A former State Department Middle East negotiator with decades of experience does not “have a lot of confidence” in Trump’s proposed Israeli-Palestinian peace plan.
By: Benjamin Kerstein/The Algemeiner
A former US State Department Middle East negotiator expressed heavy skepticism on Monday that President Donald Trump’s reportedly soon-to-be unveiled Israeli-Palestinian peace plan will accomplish anything.
“I don’t have a lot of confidence [in it],” Aaron David Miller — currently a vice president at the Washington, DC-based Woodrow Wilson think tank who worked in the past for the State Department in both Republican and Democratic administrations — told The Algemeiner.
On Monday, the The New York Times revealed what it said were leaked details of Trump’s plan, reporting that it “will not call for a two-state solution as one of its goals. … Nor will it call for a ‘fair and just solution’ for Palestinian refugees.”

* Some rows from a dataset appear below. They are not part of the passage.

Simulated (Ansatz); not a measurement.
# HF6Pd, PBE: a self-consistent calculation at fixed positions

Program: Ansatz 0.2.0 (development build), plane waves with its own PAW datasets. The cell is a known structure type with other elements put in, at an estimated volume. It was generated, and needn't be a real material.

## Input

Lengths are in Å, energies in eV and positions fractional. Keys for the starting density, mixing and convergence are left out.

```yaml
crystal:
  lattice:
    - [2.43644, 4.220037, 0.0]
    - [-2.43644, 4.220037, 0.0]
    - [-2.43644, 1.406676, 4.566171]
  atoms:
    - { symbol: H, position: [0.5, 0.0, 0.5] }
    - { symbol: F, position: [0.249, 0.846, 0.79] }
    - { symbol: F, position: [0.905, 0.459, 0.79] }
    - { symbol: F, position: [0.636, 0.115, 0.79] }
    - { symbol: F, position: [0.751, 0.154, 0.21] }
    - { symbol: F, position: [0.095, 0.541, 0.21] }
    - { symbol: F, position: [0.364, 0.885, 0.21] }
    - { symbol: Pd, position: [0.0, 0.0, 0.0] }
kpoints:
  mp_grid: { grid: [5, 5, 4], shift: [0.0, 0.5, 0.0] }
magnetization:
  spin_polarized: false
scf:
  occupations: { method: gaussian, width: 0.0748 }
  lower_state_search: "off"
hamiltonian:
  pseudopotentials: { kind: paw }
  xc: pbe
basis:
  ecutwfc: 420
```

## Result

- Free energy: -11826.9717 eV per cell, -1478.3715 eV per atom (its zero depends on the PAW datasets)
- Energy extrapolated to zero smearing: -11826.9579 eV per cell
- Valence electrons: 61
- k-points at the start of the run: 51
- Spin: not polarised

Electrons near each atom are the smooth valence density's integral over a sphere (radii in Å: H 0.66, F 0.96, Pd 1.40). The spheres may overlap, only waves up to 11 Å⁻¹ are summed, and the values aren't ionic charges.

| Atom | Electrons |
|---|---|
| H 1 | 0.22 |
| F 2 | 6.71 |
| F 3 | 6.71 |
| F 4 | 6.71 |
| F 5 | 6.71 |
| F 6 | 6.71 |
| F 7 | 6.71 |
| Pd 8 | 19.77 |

Miller downplayed the report, saying, “I worked on the peace process negotiations for 20 years. I’ve never seen a degree of radio silence imposed on any effort Republican or Democrat at any level like the degree of radio silence that’s imposed on this one.”
In Miller’s view, only Trump advisers Jared Kushner and Jason Greenblatt — along with the president — know the precise details of the plan.
“It is futile to the point of distraction to try to speculate on what’s in it or what should be in it or what won’t be in it,” he said. “We’ll find out soon enough. But I think it’s pointless to speculate.”
However, Miller insisted that any push toward peace at the moment would be largely pointless.
‘No way’ Netanyahu and Abbas will reach agreement
“There is no way,” he stated, “under these circumstances, with the gaps on the six core issues that define the Israeli-Palestinian problem — borders, security, refugees, Jerusalem, recognition of Israel as the nation-state of the Jews, and end of conflict and claims — that the prime minister of Israel and the president of the Palestinian Authority can reach an agreement. Unless one or both are prepared to scale back their demands and their needs and requirements. And I don’t see either of these two things happening.”
The real question, Miller said, is whether the plan will present “what a normal human being would describe as a basis for a serious negotiation? … I would argue that it won’t.”
Over a decades-long peace process, Miller added, Israel has generally responded to initiatives by saying “yes but” and the Palestinians by saying “no.”
“I would say the Kushner-Greenblatt-Trump plan will afford the Israelis the opportunity to say ‘yes but,’ but that it is certain to produce a ‘no’ from the Palestinians,” he continued. “That’s about the best you could do in terms of what’s actually in this thing and what it’s designed to achieve.”
Asked by The Algemeiner whether the Palestinians would be willing to negotiate on the basis of any peace plan given their rejection of the US as an honest broker following Trump’s recognition in December of Jerusalem as Israel’s capital, Miller replied, “Yes I do. If the current administration made a legitimate and honest effort to balance these requirements and produce what I just suggested, which would be a credible basis for Palestinians and Israelis to reengage in a serious negotiation.”
Miller noted that the presentation of a peace plan prior to negotiations is almost unprecedented in the history of Israeli-Palestinian diplomacy. Given this, he said, “the question is, will it be a dud, DOA? Or offer something that can entice the parties to reengage? I don’t have a lot of confidence.”